PUBLIC DEBT SPIRALLING OUT OF CONTROL

TARIQ AHMED SAEEDI 
(feedback@pgeconomist.com)
Sep 13 - 26, 20
10

Pakistan's fragile economy is facing the difficulty of managing fiscal risk that is being intensified because of the widening gap in revenue and expenditures and with the government resorting to the central bank to overcome liquidity crunch. A failure in making effective policy response to the fiscal risk leads to high interest rate and low economic growth. The current discount rate of 13 per cent is unsupportive to growth while fiscal measures are in need of revisiting by the government.

The rising fiscal deficit due to insufficient revenue and burdensome impact of flood that has ravaged a larger part of the country has also turned the government to tap inflation-triggered acquisition of debts from State bank of Pakistan.

First two months of the current fiscal year saw an enormous rise in the government borrowings from the central bank since acquiring loans from commercial bank remained a costly option for the government during the period. That lending rate of commercial bank is higher prompts government to look for other sources of liquidity main being central bank, which charges low interest rate on loans. The corollary of borrowing from central bank is stubborn inflation.

As Pakistan's economy wages battles on many fronts, the jump in government's borrowings from the central bank in two months of the current financial year to over 155 billion rupees was not accidental, indicting a surge of 416 per cent. It is notable that debt level in the same period last year had hovered below 30 billion rupees. This time round government expenditures scaled on the back of upward non-development expenditures in the backdrop of low productivity. Increasing allocations to maintain law and order and extension of financial stimulus to state-run companies weighed on the fiscal space. The government has lost control over its spending spree. Austerity measures could not enter in to the materialisation step as extravaganza by the officials continues unabatedly. Political interferences in economic decision-making are drag on national exchequers. The government is still subsidising billon of rupees to keep its political stakes intact in lose-making state-run entities. Presidential house issued decree-like recommendation to tax collector recently to levy one-time property tax on different categories of residential houses. Critics said the plan would not be successful in plugging the revenue-expenditure gap to a significant extent as with a logic they said property tax would earn government only eight billion rupees, an amount insufficient to make up for a huge shortfall. Dr Hafeez Pasha head of economic advisory council said revenue generation plan would prove itself ineffective until the government withdraws financial supports to lose-making companies. The government gives 200 billion rupees financial aids to feed such white elephants. Advocates of revolutionary changes in tax administration system believe that 500 billion rupees are siphoned off from the channel of tax system and rectification of deficiencies in the system will certainly narrow down the fiscal deficit.

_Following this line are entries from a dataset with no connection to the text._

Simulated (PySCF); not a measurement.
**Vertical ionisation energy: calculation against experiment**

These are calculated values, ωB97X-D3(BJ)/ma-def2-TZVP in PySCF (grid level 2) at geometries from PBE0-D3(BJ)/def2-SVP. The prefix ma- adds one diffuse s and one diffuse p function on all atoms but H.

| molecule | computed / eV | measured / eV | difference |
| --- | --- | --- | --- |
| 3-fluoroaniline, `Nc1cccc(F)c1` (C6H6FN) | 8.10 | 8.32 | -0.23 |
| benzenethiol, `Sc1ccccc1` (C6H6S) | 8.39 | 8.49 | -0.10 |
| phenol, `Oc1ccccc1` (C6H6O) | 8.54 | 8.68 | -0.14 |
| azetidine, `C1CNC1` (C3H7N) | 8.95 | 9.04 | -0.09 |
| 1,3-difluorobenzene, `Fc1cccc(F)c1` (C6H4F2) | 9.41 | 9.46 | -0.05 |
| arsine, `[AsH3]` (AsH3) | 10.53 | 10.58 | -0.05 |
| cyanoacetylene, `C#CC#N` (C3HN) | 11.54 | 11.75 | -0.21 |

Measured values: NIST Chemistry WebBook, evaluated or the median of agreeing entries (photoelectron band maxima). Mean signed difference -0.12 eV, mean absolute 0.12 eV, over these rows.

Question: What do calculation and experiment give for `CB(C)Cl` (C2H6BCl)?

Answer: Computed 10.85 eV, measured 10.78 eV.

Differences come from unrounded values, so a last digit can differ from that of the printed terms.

State bank of Pakistan, the apex regulator of banks and development financial institutions in the country, is yet to be freed itself from the influence of the government. Partial autonomy of the central bank is one of the reservations what may have prompted International Monetary Fund to delay disbursement of remaining 2.6 billion dollar tranches of 11.3 billion dollar Stand-By Arrangement Pakistan agreed to avert balance of payment crisis and most importantly to prevent defaults on sovereign debts two years ago. In a belated performance review this month, the Washington-based lender attributed non-realisation of outstanding tranches to among others nonautonomous status of State bank of Pakistan. This hold-up will have an implication on foreign reserve position of the country besides putting recovery at risk. IMF has offered 450 million dollar emergency flood assistance to Pakistan. This loan is in addition to 11.3 billion dollar offered as economic assistance.

The government of Pakistan has asked other countries to help the country meet budgetary chasm creviced due to the country's frontline role in the war on terror and the losses the country is enduring because of this. Tokyo conference was a highlighted event that saw many nations pledging financial supports to Pakistan. Slow materialisation of commitments exacerbated the macroeconomic imbalances of the country's economy that has lowest tax to GDP ratio.

Monsoon-triggered floods cast shadow over the economic recovery process with the country needing heavy funds for rehabilitations and reconstructions. Federal government has grinded axe to slash development expenditures to meet costs of developments of infrastructure devastated by the floods. Any such reduction means fewer developments as a whole.

Limiting public debts was also one of the conditions of loan granted by the IMF, which also has warned in its global report that public debt remains a major hurdle in the way of fiscal discipline for most of the World economies. "Public debt levels among advanced economies have reached levels not seen before in the absence of major war," said director of the IMF's fiscal affairs department. It is worthwhile to note in the report government debts in advanced economies of G20 had reached almost equal to their gross development products, 78 to 97 per cent in 2009. The lender cautioned the level is projected to surpass 115 per cent of GDP by 2015. In the same breadth, it said "limits to public debt are not etched in stone or a [definite] prediction that default is inevitable in cases of limited fiscal space... But, [in such cases] policy cannot proceed on a 'business as usual'". Obviously, IMF got a push to turn up the analysis from edgy economic progress of most of the developed nations, which are extremely depending on national exchequers' wealth or public debt to offset financial tremors triggered by the global crisis. It calls for 'change to control large primary deficits' in order to keep public debts at sustainable path.